Vladislav Felitsianovich Khodasevich

Khodasevich, Vladislav Felitsianovich

 

Born May 16 (28), 1886, in Moscow; died June 14, 1939, in Paris. Russian poet and critic.

Khodasevich, the son of an artist, began publishing his works in 1905. A traditionalist and an adherent of classical verse form. he wrote poetry that was decadent in content, for example, the collections Youth (1908) and A Happy Little House (1914). His hostility to the October Revolution of 1917 and his later tendency toward misanthropy and nihilism were reflected in motifs of underground life and flight from reality in the collections The Way of Grain (1920) and The Heavy Lyre (1922).
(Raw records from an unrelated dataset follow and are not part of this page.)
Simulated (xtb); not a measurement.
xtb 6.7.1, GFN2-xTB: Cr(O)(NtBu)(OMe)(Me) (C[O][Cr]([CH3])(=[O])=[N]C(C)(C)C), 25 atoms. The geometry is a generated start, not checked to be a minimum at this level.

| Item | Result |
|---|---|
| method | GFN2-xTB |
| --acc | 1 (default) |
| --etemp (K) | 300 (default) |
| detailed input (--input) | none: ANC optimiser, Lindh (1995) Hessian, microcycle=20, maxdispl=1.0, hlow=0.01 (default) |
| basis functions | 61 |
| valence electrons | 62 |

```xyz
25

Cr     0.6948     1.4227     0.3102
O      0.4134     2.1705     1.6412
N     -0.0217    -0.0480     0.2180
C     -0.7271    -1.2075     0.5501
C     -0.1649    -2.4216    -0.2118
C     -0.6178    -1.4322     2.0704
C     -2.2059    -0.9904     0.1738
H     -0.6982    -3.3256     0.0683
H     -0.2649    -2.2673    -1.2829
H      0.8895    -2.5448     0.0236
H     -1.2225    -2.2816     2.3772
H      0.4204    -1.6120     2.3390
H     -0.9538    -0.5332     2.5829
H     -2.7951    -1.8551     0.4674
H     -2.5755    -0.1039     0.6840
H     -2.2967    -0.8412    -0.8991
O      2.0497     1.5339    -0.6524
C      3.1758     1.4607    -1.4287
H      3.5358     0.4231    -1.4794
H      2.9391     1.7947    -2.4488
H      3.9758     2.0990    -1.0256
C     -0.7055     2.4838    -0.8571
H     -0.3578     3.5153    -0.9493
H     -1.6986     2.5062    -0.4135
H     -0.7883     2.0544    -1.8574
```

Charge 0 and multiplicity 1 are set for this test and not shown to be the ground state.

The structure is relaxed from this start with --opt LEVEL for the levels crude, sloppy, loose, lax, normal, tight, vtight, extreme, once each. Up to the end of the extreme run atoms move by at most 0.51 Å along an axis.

In 1922, Khodasevich went abroad, and in 1925 he became associated with White émigrés and published anti-Soviet articles. He criticized the bourgeois civilization of the West in certain poems, for example, “European Night.” The following works of literary scholarship by Khodasevich have retained their importance: Pushkin’s Poetical Assets (1924), Derzhavin (1931), and On Pushkin (1937).

WORKS

Sobr. stikhov. Paris, 1927.
Literaturnye stat’i i vospominaniia. New York, 1954.
“Evropeiskaia noch’.” [Stikhotvoreniia.] Moskva. 1963, no. 1.

REFERENCE

“Gor’kii i sovetskie pisateli: Neizdannaia perepiska.” In Lit. nasledstvo, vol. 70. Moscow, 1963.
Orlov, V. “Minuvshii den: Poety nachala veka.” In his Pereput’ia: Iz istorii russkoipoezii nachala XX v. Moscow, 1976.